Now, the tide may be turning, and in Paul Krugman, the world's most widely read economist and one of its most influential political commentators, charts the way to reform.
Krugman ranges over a century of history and shows that neither the American middle-class nor the baby boomers who grew up in the increasingly oligarchic nation we have become over the past generation evolved naturally. Both were created, to a large extent, by government policies guided by organized political movements.
The Conscience of a Liberal promises to reshape public debate about American social policy and become a touchstone work for an entire generation.
©2007 Paul Krugman; (P)2007 Random House, Inc. Random House Audio, a division of Random House, Inc.
"A compelling historical defense of liberalism and a clarion call for Americans to retake control of their economic destiny." (Publishers Weekly)
Old soldier. Gentleman farmer. Ex-northerner, I hate snow. Ubuntu user. Democrat, but only because the other party is marginally worse.
I never fully realized what a historical anomaly the 40s, 50s, 60s and 70s were. Krugman makes the case that those few decades brought us closer to the vision of our founding fathers than any other time in our history: broad consensus, expanding middle class, a flatter society. The past 30 years have seen the pendulum swing back, a return to the Gilded Age, authoritarianism, corporatism, a disappearing middle class, and a highly privileged few. The founders of our country fought their revolution against the authoritarians and oligarchs of their time. We must do the same against ours.
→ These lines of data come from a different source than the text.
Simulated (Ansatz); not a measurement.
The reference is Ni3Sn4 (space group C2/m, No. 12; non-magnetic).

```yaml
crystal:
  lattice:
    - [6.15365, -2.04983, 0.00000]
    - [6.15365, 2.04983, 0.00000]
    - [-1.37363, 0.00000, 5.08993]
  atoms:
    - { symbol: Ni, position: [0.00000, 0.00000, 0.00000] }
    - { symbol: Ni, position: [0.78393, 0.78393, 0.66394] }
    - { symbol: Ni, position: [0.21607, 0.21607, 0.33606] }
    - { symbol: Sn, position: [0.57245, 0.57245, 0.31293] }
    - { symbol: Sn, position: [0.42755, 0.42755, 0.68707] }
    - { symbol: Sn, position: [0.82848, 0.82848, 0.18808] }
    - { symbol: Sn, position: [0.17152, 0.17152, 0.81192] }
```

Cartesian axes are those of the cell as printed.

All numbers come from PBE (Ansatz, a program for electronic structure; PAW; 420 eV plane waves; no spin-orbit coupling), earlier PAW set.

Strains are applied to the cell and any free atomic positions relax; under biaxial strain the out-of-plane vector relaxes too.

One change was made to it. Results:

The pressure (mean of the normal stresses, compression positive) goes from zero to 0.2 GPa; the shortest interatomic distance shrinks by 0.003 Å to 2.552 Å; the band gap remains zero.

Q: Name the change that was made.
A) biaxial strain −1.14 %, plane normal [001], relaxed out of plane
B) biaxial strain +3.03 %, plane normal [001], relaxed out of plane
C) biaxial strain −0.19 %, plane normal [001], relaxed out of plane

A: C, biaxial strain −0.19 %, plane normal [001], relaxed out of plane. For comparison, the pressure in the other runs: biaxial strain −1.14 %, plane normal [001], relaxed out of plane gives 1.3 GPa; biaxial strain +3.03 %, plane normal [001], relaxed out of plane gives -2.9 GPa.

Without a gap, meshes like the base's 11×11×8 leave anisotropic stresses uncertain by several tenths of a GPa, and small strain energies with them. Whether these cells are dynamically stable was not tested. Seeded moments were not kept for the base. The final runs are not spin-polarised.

This book is a must read (listen?).
This is one of those books you should get college credit just for listening to. You may find yourself replaying the chapters again and again in order to fully grasp the concepts. Very well written and presented. The narrator is one of the best I have heard. Overall very interesting information if you agree with the author on everything or not.
If you want to become an informed citizen and not throw away your ballot in what is looking more and more like the most important election in fifty years, this book, along with former Vice President Al Gore’s recent book, are required reading. Presented in a manor easy to understand, even with statistical research thrown in, Mr Krugman's attack on Movement Conservatism and its threat to all things we hold sacred hits like an approaching storm. His antidotes to get us back on track are well thought out and seem amazingly reachable, like the calm after the storm is over.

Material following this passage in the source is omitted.